This Is My Last Resort: Again, much of On the Count of Three relies on Carmichael’s balancing act of tones, and occasionally he fumbles enough to give you pause. Racial and homophobic slurs are trotted out unabashedly, only to walk them back through assurances that “it’s the intention of the word” or half-hearted expressions of white guilt. The latter works better than the former, especially given the entertaining dissonance between Kevin’s white-ally wokeness and the murderous intentions of his final hours on Earth: a running gag revolves around the cathartic joy Kevin gets from waving a gun around, despite being morally opposed to them (“It’s my right to bear this arm for some reason!” he shouts back at a gas station attendee he just held up).

But apart from those occasional scenes, the experiential differences between a white and Black best friend feel largely ignored, when they would have been an intriguing minefield to plumb for two friends airing out all their final thoughts at the end of their lives. Much as they claim they know each other better than anyone else, there’s always a frustrating disconnect in performance and experience that still make them feel like they’re in their own worlds. And that might be the point.
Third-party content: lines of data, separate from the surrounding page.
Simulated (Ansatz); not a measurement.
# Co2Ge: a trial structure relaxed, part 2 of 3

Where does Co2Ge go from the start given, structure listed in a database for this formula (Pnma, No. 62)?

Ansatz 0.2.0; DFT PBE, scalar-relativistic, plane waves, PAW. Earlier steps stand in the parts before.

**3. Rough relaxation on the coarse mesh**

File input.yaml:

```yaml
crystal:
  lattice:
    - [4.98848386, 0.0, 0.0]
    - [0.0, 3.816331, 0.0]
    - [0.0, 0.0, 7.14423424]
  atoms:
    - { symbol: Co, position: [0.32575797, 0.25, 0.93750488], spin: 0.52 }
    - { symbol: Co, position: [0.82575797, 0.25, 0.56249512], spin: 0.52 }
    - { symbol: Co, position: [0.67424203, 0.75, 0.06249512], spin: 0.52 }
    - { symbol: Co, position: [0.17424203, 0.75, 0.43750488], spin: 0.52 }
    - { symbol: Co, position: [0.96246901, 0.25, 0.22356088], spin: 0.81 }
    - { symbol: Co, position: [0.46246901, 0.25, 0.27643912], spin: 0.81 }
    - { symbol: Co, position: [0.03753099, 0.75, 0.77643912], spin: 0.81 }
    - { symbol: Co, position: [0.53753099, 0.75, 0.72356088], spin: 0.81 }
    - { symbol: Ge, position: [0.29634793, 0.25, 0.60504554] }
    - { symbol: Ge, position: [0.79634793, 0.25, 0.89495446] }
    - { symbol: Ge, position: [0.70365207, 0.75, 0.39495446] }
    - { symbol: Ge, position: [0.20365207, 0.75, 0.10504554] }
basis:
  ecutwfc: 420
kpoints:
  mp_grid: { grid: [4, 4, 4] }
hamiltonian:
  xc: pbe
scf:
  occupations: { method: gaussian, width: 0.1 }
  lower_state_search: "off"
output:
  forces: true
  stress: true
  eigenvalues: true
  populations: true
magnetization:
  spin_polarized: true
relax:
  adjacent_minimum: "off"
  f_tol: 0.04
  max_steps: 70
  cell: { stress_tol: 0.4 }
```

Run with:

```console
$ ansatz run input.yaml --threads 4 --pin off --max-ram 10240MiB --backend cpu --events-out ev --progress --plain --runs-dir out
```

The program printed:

The Verdict: While the third act devolves into some broader swings that the rest of the movie doesn’t successfully build to, there’s a lot about On the Count of Three that will charm, particularly if you’ve struggled with similarly self-destructive friendships. There’s always that one person in your life who you can’t get rid of, no matter how self-destructive they’re being, because you know and love that person so much their pain reflects in yours. Even as On the Count of Three tumbles toward an ending as unpredictable as it is slightly unearned, the bones of its central performances and unabashed embrace of its concept keep you glued to the screen. Carmichael’s got something really special here, and it’ll be intriguing to see what a second feature bodes for him now that he’s really gotten his feet wet.